But this southern engagement also has a pernicious side, entrenching high-carbon development.

The coal and gas rush

Mozambique now ranks second, after Mauritius, in India’s foreign direct investment in Africa. Much of it is targeting Mozambique’s burgeoning coal and gas industries.

In 2008, geologists confirmed the Moatize coal seam in Tete province is the world’s largest untapped coal deposit. It was rich in coking coal, used for manufacturing steel, and thermal coal, used for power generation. Mozambique is the second-largest player in coal in Africa, according to the Africa Energy Outlook.

Mozambique’s extractive boom has shifted to the Rovuma Basin, on the border with Tanzania, where Africa’s largest gas discovery occurred in 2011. Major investments are underway, with production expected for 2020. Analysts project that Mozambique will gain $115 billion from liquefied natural gas exports from 2020 to 2040. This will potentially reshape the state budget, but require costly processing facilities.

While Brazil’s Vale and UK-based Rio Tinto were initially dominant, Indian firms have growing influence in Mozambique’s coal industry, spurred by Indian demand.

In 2014 Rio Tinto sold its Mozambique coal assets to India’s state-run International Coal Ventures. India’s Jindal operates Tete’s second-largest coalmine by production capacity. Indian firms and Vale plan to construct coal-fired power plants to fuel their operations. They will sell the excess power to Mozambique’s electricity utility.

These coal operations are detrimentally affecting nearby communities. To make way for Vale’s operations, 1300 rural families were relocated in 2009.

 

President Felipe Nyusi’s state visit to India. The New Indian Express

 

An investigation by the Mozambique Centre for Public Integrity found the company had pursued a divide and rule strategy in dealing with the community. Houses for resettlement were built with leaky roofs and without foundations.

According to activists, Jindal has not found suitable land for resettlement and initiated mining while communities remain in the area. In some cases, mining was started before Environmental Impact Assessments were completed.

Much of Mozambique’s gas is destined for Asian markets. Several Asian importers are jockeying for blocks of gas fields operated by Italian and US firms. A number of Indian firms jointly agreed to invest $12 billion to develop an offshore block. India and Mozambique signed an accord in October 2014 to enhance cooperation in the nascent gas sector but very little content is publicly available.

Limited low carbon and renewable energy options

The growing threat of climate change has boosted the profile of renewable energy. The Mozambican government is pursuing investment in this area. Yet the state’s interest in renewables is tempered by the push to expand broader energy access. Mozambique has an electrification rate of 20.2%, among sub-Saharan Africa’s lowest.

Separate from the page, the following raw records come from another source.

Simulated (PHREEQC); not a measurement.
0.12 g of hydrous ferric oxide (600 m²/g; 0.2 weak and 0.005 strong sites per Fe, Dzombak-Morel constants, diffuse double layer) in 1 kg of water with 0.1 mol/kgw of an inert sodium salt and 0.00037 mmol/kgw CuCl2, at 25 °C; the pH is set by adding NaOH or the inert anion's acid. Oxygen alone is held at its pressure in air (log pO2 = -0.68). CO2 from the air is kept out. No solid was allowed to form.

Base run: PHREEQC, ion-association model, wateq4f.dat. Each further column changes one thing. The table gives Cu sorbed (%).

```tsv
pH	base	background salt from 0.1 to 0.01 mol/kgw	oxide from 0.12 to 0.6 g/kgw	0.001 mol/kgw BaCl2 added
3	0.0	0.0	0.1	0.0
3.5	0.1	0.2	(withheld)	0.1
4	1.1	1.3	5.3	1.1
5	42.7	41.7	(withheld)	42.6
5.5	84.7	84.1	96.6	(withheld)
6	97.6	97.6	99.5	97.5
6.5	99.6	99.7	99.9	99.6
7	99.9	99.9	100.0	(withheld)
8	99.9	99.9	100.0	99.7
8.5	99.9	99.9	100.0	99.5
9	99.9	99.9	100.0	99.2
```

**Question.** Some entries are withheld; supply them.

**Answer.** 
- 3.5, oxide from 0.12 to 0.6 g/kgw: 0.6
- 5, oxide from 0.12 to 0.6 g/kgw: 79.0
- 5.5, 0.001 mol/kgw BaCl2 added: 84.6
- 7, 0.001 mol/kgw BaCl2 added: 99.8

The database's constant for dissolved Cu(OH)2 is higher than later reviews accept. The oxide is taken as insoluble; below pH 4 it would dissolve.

A key example of BRICS engagement in low carbon development involves the tender to construct Mozambique’s first solar module plant. The project was facilitated by a $13mn concessional loan from India’s Exim Bank and managed by the Mozambican state agency, National Energy Fund.

The plant opened outside Maputo in 2013, producing 5MW of capacity annually. The inputs are externally sourced and Mozambique’s energy fund purchases most output, with little marketing to households. Only Indian firms were eligible to tender, reflecting India’s influence over the process.

Our research suggests India’s engagement in renewable energy in Mozambique is increasing. But it pales in comparison with amounts invested in extractive resources.

India on the high carbon road

BRICS engagement in Africa has encountered little criticism. Indian investors are opening vast resources in Mozambique while building privatised infrastructure, such as upgrading the colonial-era railway linking Tete with Beira port.

Some view this as fostering growth and diversifying international partnerships. And this could potentially extend beyond energy into mutually beneficial co-operation and knowledge exchange.

But Indian investors targeting Mozambique’s extractive resources risk pushing the county onto a high-carbon pathway. This can be seen in the planned coal-fired power plants and involuntary population displacement. Such moves could steer the country in an unsustainable direction, making green growth and climate resilience more difficult to achieve.